BANSHEE PRIME V3 REVIEW
Words by Joe Mackey
Photos by Spencer Rathkamp
Banshee Bikes is a smaller Canadian mountain bike brand with a very loyal following of riders who simply want to ride. Banshee riders are not looking at marketing propaganda to help them decide what to buy, they already know what they want. Banshee has a range of aluminum bikes ranging from their Amp dirt jump frame through to their Legend downhill bike. We have been riding the Banshee Prime, which is now in its third iteration. Billed as their do-it-all, aggressive trail bike, ready to handle anything from a mile crunching trail ride through to enduro laps, we were excited to put some time on our new Banshee Prime V3.
Banshee’s Prime is not an overly fancy or flashy bike, but instead caters to riders looking for a burly bike that can handle just about anything. Banshee is respected for their aluminum manufacturing and it is easy to see why. The Prime V3 uses hydroformed 7005 T6 alloy opposed to the more common 6061 T6 as the 7005 T6 offers a stronger and stiffer frame than 6061 alloy but is also more expensive to work with. This tubing is used on all of Banshee’s bikes to deliver the strongest frames possible. Adding to the strength of the frames are internally ribbed stays that use extra bracing material for more consistent stiffness, resulting in better handling and control out on the trail.
The most identifying part of the Prime is Banshee’s Shock Cage. This Shock Cage consists of two complex 3D forged sections welded together, that connect the BB, lower shock mount and two main frame pivots. This is the foundation of Banshee’s KS2 suspension platform and heart of the frame’s stiffness. The Shock Cage essentially isolates the loads created by the rear suspension, relieving the stress on the front triangle and creating a more consistent ride quality. In addition, the shock is mounted very low and centrally in the frame, lowering the center of gravity and creating a balanced weight distribution. Unfortunately, the compact nature of the shock cage prevents certain large-piggyback shocks from being compatible with the Prime, however there are plenty of high-performance units that do fit. The KS2 dual-link suspension platform uses a trunnion mounted shock, with a progressive nature that should help keep things in check when going big.
On the geometry side of things, the Banshee Prime is bang on for a 2021 trail bike. The size large tested had a reach of 470-millimeters and a head tube angle of 66-degrees in the neutral setting. The linkage features a chip that can be put in a low setting, slackening the head tube angle by half a degree to 65.5 degrees. Seating position is well centered thanks to a 77.2-degree effective seat tube angle, and there are relatively low seat tube lengths across the M-XL size range to allow for the use of long droppers. The bottom bracket sits at 22mm below the axles un-sagged, and the chainstays are a long 450mm across all sizes to offer the desired weight balance.

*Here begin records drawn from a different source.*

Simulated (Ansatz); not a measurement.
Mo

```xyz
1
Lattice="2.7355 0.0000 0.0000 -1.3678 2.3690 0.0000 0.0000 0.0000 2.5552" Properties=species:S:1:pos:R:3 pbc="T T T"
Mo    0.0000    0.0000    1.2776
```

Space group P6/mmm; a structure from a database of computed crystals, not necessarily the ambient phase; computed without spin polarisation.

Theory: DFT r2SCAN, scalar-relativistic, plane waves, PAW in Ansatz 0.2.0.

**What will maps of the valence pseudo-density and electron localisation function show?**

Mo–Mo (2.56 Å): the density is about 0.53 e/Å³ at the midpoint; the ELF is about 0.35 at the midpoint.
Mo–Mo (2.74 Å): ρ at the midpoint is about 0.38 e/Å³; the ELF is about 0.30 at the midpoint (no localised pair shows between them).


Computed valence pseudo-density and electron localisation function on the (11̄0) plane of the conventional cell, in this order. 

This geometry should be spot on for aggressive trail and all-mountain riding, complimenting the 135mm of rear travel. There are of course slacker and longer bikes out there, but the Prime hits a sweet spot for riders looking for a “Jack of all trades” trail bike. Banshee designed the Prime to run forks in the 140-160mm range and was tested with a 150mm MRP Ribbon fork.
Wrapping up this durable and burly frame design is a threaded bottom bracket, splined ISCG05 tabs and modular rear dropouts that allow riders to run 142 or 148 rear spaced wheels, which is a really nice touch from Banshee for riders looking to upgrade frames who already own good quality older kit. The Prime can accommodate meaty 29×2.6 tires or 27.5×2.8 rubber if desired. This bike is only available as a frameset at a price of $2,250, that includes a Fox DPX2 shock, headset, and dropouts of choice, so it’s down to you to spec your own machine.